I know it’s one of the oldest cliches on football, but this morning’s Academy match at Treforest against Arsenal was a classic game of two halves. For forty five minutes, City played excellently and completely dominated their opponents, but, after the break, Arsenal were just as on top as we had been (more so probably) and although 2-2 was probably right over the ninety minutes, i think by the end City were definitely the side who were grateful for the draw.
So, draws at Liverpool and at home to Arsenal in your first four league matches sounds pretty impressive, but what has happened in the three weeks between those games tells the story on what has been a disappointing start to the season for the Under 18’s in terms of results and, to a lesser extent, performances. First, there was an unlucky loss, but so-so display in losing 3-2 to Sheffield Wednesday and then last week’s 6-1 hammering by a strong Fulham side must have hit confidence hard – things weren’t helped either by a 3-2 home loss in a midweek friendly with Bristol Rovers either.
Against that backdrop, the way City started off against Arsenal came as a very pleasant surprise. Malky Mackay has emphasised that he wants a pressing game from his team when the opposition is in possession and the Academy kids gave as complete an exhibition of this as I have seen from a City team this season. Arsenal were given no time to settle into any sort of rhythm by a fired up and physical City side with Mamadou Diallo impressing in particular with his tackling. Playing a fluid 4-5-1 which soon changed into 4-3-3 with Theo Wharton and Jannis Drais supporting lone striker Jesse Darko when they were attacking (which was most of the time), City made their opponents look pretty bedraggled and ordinary with their urgency and, at time, neat football. If there was a criticism during the first half, it was that City didn’t really create the chances their superiority merited – Joe Ralls’ corner went straight into the net, but the goal was correctly disallowed for a foul and Darko fired not far over, while Wharton was crowded out when Arsenal, not for the first time, lost the ball in a dangerous area.
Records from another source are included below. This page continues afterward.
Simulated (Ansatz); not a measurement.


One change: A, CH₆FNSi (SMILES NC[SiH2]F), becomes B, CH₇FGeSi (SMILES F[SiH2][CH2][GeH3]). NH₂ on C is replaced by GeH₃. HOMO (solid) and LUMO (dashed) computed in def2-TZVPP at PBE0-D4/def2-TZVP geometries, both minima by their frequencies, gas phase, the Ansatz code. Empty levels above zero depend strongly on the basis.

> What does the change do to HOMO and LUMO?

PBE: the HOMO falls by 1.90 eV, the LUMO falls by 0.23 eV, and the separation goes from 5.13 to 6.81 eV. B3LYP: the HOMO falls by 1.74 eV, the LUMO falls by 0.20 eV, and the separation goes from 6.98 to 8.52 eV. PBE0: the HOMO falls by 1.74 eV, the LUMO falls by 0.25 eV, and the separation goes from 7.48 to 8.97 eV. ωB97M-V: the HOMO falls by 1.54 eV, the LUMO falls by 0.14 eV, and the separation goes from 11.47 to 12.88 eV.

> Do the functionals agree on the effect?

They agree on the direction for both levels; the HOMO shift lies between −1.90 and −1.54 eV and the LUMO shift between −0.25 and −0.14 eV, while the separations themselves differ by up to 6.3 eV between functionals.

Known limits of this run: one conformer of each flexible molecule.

City had just the one goal lead at the break to show for their complete dominance. This arrived after around twenty five minutes when a superb long ball by Ralls was seized upon by Darko who first showed good pace to reach the ball and then fine finishing to hit his shot over the Arsenal keeper from about twenty yards out. The turning point of the game though probably came in the last minute of the half when Drais, playing as well as I have seen him, chased another long ball and was brought down for an obvious penalty – unfortunately though Ralls low effort was not struck too well and, once he chose the right way to go, the Arsenal keeper was able to make a pretty routine save.
If City could have got two goals clear, maybe the second half would have worked out differently, but the delay in taking the penalty while Drais received treatment was a double blow for them in that it may well have effected Ralls and the injury he picked up also left the French striker, who had been so effective beforehand, something of a passenger when his team least needed one. Perhaps the wind, which did not seem that strong, that was blowing down the pitch effected things more than I thought it did, but I reckon a more likely explanation as to why things changed around so much after the break was that City had put so much into the first half that they simply began to tire. Where all the play had been towards the Arsenal goal previously, it was now City who were under pressure – for a while, they coped quite well, but something had to give eventually and, in some ways, the equaliser when it came after about an hour was similar to City’s goal as a long ball was chased down and then expertly finished by the scorer.
For the next twenty minutes, it looked like there could only be one winner – City rode their luck and had to rely on some good saves by their keeper, but, to their immense credit, they managed to lift the siege with ten minutes left as Kevin Saint-Luce first saw his shot saved and then put his side in front from close in after all three subs combined well. Arsenal’s response was impressive and only a great save stopped them equalising (I wish I knew the keeper’s name to give him the credit he deserved but, in these early season matches in particular, it’s hard to identify players who you are only seeing for the second or third time), but they were not going to be denied for long and they equalised for a second time when City couldn’t deal with a cross from their left. After this, both sides went all out for the winner – Arsenal twice came so close as efforts flew just wide and just over, but City also finished strongly with another effort by Saint-Luce being blocked by the keeper and then claims for a penalty being denied by a ref who I thought did a good job overall.
A game which offered more entertainment than the one I was to watch at Cardiff City Stadium a few hours later ended with honours even – I’m not going to nominate a City man of the match because, although their performances weren’t complete in that they faded after the break, I thought all of the team gave everything they could and were a credit to the club. Just a quick word about the Under 16’s to finish, they lost 1-0 in a match which, from the limited amount I saw seemed to get a bit feisty at times!